Chado icon indicating copy to clipboard operation
Chado copied to clipboard

Changes to Chado Installation

Open spficklin opened this issue 7 years ago • 3 comments

This issue imported from the Chado v1.4 requested changes google doc:

Changes to Chado Installation that Karl O. Pinc suggested

http://gmod.827538.n3.nabble.com/RFC-Chado-relase-v1-3-tp4048655p4048701.html

  • Do not delete tables before installing. (If the table already exists the transaction should roll back.)
  • Do not be so chatty, display only warnings and errors, not informational messages.
  • I would like to have it be possible to install Chado into it's own schema. The first step for this is to get rid of the multiple schemas that Chado currently uses.
  • I would like to see Chado be able to be installed modularly. At present this is rather-to-very difficult. (At least it's difficult if you want only Chado. I don't know the process if Tripal is involved.) See email link for ideas on how to do this.
  • In a follow up email, Siddhartha Basu suggested releasing just the DDL without the software.

spficklin avatar Jan 10 '18 18:01 spficklin

I believe it is already possible to install chado in it's own schema, though it is probably clunky. I worry that moving the stuff in their own schemas into the "main" one will break software. @kpinc , what use case do you want to address with putting Chado in it's own schema? If you just want to move it out of public, I don't see what you need to move the "other" schemas into the same chado schema. Alternatively, if you want to have multiple Chados (ugh) having the other schemas does present a problem. I imagine Tripal (@spficklin ?) would be the most impacted by a change, as well as the GBrowse adaptor (yikes, which I know people still use!).

scottcain avatar Aug 03 '18 18:08 scottcain

Hi Scott,

The short answer is that using schemas is good practice.

Apologies for the rambling answer below. My memory improved as I wrote.

On Fri, 03 Aug 2018 11:28:50 -0700 Scott Cain [email protected] wrote:

I believe it is already possible to install chado in it's own schema, though it is probably clunky.

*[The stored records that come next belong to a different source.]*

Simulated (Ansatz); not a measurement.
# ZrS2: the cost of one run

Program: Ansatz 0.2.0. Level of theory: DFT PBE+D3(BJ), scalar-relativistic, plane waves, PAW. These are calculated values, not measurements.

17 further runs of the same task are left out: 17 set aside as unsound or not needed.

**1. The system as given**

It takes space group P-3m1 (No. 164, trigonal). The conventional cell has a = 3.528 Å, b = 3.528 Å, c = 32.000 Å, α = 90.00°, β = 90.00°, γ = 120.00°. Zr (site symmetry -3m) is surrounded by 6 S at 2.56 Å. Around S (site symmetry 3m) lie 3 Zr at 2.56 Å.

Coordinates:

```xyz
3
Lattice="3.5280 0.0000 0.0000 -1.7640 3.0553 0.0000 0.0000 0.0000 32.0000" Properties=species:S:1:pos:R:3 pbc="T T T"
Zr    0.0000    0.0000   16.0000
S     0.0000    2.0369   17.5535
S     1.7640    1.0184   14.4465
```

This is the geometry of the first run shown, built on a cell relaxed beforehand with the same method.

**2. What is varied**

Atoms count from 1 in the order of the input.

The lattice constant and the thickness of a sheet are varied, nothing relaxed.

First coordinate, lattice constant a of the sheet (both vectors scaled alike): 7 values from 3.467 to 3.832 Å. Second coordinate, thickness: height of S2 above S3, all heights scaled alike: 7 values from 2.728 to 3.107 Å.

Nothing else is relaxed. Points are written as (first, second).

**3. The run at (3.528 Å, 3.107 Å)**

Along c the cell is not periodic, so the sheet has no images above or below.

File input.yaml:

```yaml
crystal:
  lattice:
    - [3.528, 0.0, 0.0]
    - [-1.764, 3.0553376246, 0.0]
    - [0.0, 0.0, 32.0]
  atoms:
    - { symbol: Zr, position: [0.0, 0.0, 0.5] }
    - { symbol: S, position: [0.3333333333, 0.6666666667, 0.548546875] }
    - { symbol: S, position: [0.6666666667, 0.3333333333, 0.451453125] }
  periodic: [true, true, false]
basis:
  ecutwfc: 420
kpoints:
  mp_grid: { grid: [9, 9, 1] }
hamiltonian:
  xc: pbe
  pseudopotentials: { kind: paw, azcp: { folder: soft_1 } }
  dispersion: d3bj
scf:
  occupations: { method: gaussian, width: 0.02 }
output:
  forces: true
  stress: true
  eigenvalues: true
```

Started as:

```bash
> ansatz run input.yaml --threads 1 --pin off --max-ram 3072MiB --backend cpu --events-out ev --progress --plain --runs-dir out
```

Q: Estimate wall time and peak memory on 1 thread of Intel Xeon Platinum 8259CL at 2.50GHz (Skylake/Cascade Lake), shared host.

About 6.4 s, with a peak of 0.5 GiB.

We installed chado in its own schema. It was clunky, involving modification to the source in several places. I recall "public" being hard-coded.

I worry that moving the stuff in their own schemas into the "main" one will break software.

I'm not clear what this statement means. What is "the stuff"?

In the for what it's worth category, I don't see why the schema into which chado installs cannot be chosen by the user. If desired chado could be installed in the public schema. This should depend on the user's search_path setting -- whatever schema is first is where chado gets installed. The installation process which existed when we installed chado did this, but only "mostly".

@kpinc , what use case do you want to address with putting Chado in it's own schema?

In our case it's often a matter of namespace visibility. Chado has a lot of tables and many people with database access don't use chado. Others use chado in conjunction with tables in other schemas. (Demographic data, etc.) Most people use a generic Postgres interface (think pgAdmin). Lumping all the tables/views into a single schema presents a confusing number of relations in the user interface. Better that each user be able to choose the schema (s)he is working with and see those tables.

The search_path is set such that joins between schemas don't require schema qualification in the user's SQL. Unless the user wants to change things and schema-qualify tables located in little-used schemas.

In the general case some advantages of schemas are laid out in the "Database Schema Recommendations for an Application" section of:

https://wiki.postgresql.org/wiki/Database_Schema_Recommendations_for_an_Application

The reason why, by the way, the above recommends deleting the public schema is because of CVE-2018-1058. See:

https://wiki.postgresql.org/wiki/A_Guide_to_CVE-2018-1058:_Protect_Your_Search_Path

CVE-2018-1058 is another reason why the schema into which Chado installs should not be hardcoded.

FWIW, we have never had a public schema. Every schema has a dedicated purpose. This lets us clean up unused stuff, provides security, reduces clutter, etc. When chado wanted to install into a schema that didn't exist this presented a problem.

Security is a big point here. We have a fair number of users, most of which have no access to chado, much less write access to chado tables. Easy to control with permissions on schemas. But if chado were in the public schema, along with who knows what else, security would be a nightmare.

If you just want to move it out of public, I don't see what you need to move the "other" schemas into the same chado schema.

Again, I don't understand. Are you talking about the several other schemas that come with Chado? There's no reason why these shouldn't exist as independent schemas. It would be nice if the installation process was structured such that the names of these schemas were not hardcoded -- but that's an additional enhancement.

Alternatively, if you want to have multiple Chados (ugh) having the other schemas does present a problem.

Well, not if the other schemas can also be installed with names of the user's choosing. As long as you're going there it'd be nice to not have to install these other schemas. If they're not used it'd be nice to not have them. (I have no recollection now of whether we use them, but we probably don't.)

Multiple chados should probably be put into multiple databases, although just as with us and our multitude of schemas there's probably a case to be made somewhere for cross-Chado-instance joins.

(Our typical user has, if I'm remembering right, 5 schemas in their search path. Not counting the system schemas.)

I imagine Tripal (@spficklin ?) would be the most impacted by a change, as well as the GBrowse adaptor (yikes, which I know people still use!).

In theory, they should rely on the search_path and shouldn't have to be modified. Of course if they already hardcode schema qualification into their SQL this would be a problem.

Regards,

Karl [email protected] Free Software: "You don't pay back, you pay forward." -- Robert A. Heinlein

kpinc avatar Aug 03 '18 19:08 kpinc

Unfortunately this is I big change, and while I think it's a good idea to do, I don't have the bandwidth to do it now. Perhaps after 1.4.

scottcain avatar Dec 04 '18 01:12 scottcain